Shortage of scientists in Spain

60,000 New Scientists Needed in Spain over the next 4 years

Carlos Martínez, the president of the Spanish High Council for Scientific Research (Consejo Superior de Investigaciones Científicas -CSIC) said yesterday that Spain needs around 50,000 to 60,000 new scientists over the next 4 years and that this requirement would almost certainly have to be filled by scientists recruited from outside the country.

He also said that the CSIC was in negotiations with the government a project called Genius Programme 2010. The main aim of this project is to secure the state’s commitment to spend 2% of Spain’s GDP on research programmes.

Martínez sees two major challenges ahead: the internationalization of Spanish researchers and the need for a university degree course in research which was included in the Spanish Socialist Party’s manifesto prior to the last elections. He said that the degree in research already existed in draft form and that he hoped that this would also be implemented when a new law on agencies comes into effect.
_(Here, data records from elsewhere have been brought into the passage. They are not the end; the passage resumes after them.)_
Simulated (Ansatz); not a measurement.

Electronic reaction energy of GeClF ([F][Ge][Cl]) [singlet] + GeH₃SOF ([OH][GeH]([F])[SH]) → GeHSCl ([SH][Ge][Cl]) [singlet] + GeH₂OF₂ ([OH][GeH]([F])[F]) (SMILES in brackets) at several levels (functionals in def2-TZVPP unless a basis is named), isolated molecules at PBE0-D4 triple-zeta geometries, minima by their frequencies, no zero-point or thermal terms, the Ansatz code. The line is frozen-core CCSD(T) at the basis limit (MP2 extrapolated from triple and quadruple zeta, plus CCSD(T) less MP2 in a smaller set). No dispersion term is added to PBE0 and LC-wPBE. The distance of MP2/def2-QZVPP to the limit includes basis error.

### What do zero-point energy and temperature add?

When speaking about the need for more scientists and researchers in Spain he said that Spain needed to participate more in international organizations and that it would be beneficial if Spanish scientists occupied important posts in the international arena. According to Martínez’s calculations there are just 5.5 scientists for every 1000 Spanish inhabitants which is 35% less than the European average. The leader of CSIC told media sources that the majority of the country’s scientists worked in Spanish universities and that there was a clear need for greater financial support for other research organisations. He also claimed that the current shortage in Spanish scientists meant that institutions often had to recruit from abroad.